On RW, You might see either Emerson Etem, (he played both wings) or, more likely, Kyle Palmieri or Jacob Silvferberg.

Palmieri is only 23 and the former first found pick in 2009 has already played 141 NHL games and has been increasing his offensive output every year…finishing last season with 14G and 31P.

Silfverberg, the 23 year old Swede who was acquired in the Bobby Ryan trade to Ottawa, was only able to play 52 games last season due to injury but came out of the gate blazing and managed 10G and 23P last season.

With another year of development, and a return to health, I could easily see a 20G 40P season out of him.
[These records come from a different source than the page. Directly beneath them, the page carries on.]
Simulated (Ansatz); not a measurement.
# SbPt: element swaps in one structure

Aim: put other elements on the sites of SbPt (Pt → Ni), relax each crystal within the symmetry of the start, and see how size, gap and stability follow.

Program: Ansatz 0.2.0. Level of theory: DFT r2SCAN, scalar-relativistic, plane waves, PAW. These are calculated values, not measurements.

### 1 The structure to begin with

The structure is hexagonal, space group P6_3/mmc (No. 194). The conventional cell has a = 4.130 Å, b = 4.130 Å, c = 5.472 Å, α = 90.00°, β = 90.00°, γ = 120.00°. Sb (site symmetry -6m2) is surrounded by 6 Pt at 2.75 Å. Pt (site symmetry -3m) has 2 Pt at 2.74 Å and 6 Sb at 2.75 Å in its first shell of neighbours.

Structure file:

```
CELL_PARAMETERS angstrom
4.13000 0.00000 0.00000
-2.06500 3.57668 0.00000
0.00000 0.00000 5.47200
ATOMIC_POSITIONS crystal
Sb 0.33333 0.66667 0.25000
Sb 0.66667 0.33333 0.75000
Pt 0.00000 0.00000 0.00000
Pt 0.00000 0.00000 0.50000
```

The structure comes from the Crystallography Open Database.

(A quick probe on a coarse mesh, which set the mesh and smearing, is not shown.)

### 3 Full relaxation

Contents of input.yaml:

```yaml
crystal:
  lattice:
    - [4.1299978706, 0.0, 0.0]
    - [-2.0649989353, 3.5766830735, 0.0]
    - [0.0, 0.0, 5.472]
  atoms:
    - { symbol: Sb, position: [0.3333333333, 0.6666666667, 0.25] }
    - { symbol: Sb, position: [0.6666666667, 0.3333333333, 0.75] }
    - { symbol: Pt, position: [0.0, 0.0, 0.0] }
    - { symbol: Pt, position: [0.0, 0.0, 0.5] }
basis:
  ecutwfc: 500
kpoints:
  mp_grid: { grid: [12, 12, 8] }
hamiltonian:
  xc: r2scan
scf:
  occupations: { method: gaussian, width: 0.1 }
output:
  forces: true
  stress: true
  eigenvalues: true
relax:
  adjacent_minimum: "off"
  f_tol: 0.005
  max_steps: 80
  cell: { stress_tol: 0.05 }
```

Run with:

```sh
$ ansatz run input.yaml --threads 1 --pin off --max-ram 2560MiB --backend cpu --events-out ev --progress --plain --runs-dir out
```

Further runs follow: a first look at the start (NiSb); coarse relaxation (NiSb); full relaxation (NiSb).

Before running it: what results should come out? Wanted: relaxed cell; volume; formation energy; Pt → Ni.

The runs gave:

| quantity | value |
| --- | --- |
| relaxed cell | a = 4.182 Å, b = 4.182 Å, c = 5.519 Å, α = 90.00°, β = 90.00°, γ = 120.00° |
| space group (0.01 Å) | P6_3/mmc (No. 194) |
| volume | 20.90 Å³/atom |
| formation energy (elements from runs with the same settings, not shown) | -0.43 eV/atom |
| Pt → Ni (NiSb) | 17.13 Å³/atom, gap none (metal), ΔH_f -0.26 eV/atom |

Given that The Ducks second line is anchored by one of the best two way centres in the league and that they have several good (although somewhat inexperienced) options on the wing. I would mark them an 8.


Arizona – 3

The Coyotes second line, at least according to the depth chart on Cap Geek, appears to be Lauri Korpikoski – Martin Hanzal – Martin Erat

Korpikoski’s best season came 4 years ago when  he scored 19G and 40P. the 28 year old Finn is much more suited to 3rd line duty but when rookie Brandon MacMillan is the next best option, the Coyotes lack of forward death is very exposed here.

Martin Hanzal, at centre. is a big (6’6 230) bruising centre who once again is likely more suited to 3rd line duty on a good team. He came close to his career high in goals last season with 14 so he’s not going to produce much scoring and may have to be #1C until Antoine Vermette is healthy. Yikes.

The RW spot is fluid since the Coyotes are apparently going to try Sam Gagner at wing and he may supplant Erat who has managed to score an astounding 8 goals over the past TWO NHL seasons.

Gagner should certainly be able to surpass that but he is also very weak along the boards and can’t win a puck battle to save his life.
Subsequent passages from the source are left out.